Many assumed the election in a heavily Democratic state would be a shoe-in for Attorney General Martha Coakley, the party’s candidate. But the race tightened up near the end.

Not being a Massachusetts resident with voting privileges, I have not closely investigated the political positions of the two candidates. But I did hear of two verbal errors committed by Ms. Coakley late in the game.

First, she referred to former Red Sox pitcher and World Series hero Curt Schilling — whose bloody sock is displayed in Cooperstown — as a New York Yankees fan. Her campaign keeps claiming it was a failed joke.

Second, she made a dismissing comment about campaigning outside Fenway Park, Boston’s beloved historic ballpark.

To me, that sounds like an 0-2 count — an unenviable position to be in whether facing Schilling in his prime or Republican candidate Scott Brown today.

Later tonight we will know the results of the race. Pundits will talk about the implications of the election as they pertain to partisan balance, filibustering and pushing though a legislative agenda.

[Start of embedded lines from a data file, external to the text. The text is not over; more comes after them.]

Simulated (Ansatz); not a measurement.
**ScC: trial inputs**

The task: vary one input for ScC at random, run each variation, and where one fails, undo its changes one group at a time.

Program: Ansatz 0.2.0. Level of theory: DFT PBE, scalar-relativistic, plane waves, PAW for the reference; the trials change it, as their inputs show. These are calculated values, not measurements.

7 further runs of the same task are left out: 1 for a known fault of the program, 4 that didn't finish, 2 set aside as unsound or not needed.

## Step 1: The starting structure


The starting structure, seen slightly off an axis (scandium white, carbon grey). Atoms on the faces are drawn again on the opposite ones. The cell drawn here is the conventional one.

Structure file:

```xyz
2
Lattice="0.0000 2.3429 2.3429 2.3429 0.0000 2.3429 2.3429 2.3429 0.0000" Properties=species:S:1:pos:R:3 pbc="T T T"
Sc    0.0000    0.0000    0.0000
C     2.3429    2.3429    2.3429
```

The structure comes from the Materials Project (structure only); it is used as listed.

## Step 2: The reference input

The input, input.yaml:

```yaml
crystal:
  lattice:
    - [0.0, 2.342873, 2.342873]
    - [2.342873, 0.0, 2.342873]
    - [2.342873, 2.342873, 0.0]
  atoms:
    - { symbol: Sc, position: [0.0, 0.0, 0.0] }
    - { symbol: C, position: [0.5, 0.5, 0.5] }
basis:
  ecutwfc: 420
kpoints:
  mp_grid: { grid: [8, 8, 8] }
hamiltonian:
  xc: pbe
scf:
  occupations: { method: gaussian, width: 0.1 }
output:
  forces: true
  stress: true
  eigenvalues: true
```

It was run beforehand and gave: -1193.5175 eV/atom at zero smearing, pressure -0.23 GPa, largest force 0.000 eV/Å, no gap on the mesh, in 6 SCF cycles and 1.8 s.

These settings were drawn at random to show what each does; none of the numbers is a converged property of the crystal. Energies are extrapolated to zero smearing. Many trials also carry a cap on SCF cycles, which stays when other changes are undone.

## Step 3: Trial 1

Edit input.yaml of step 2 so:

But the election could be impacted by something else very American: baseball.

As one political pundit, George Will, wrote years ago in his book, Bunt: “…Baseball is a pretty sight and a nice experience, win or lose, particularly if it is watched in a nice park.”

So win or lose tonight, Martha, I hope you will find your way to Fenway this spring to learn a little more about the American pastime. It could benefit your political career and enhance your overall well being.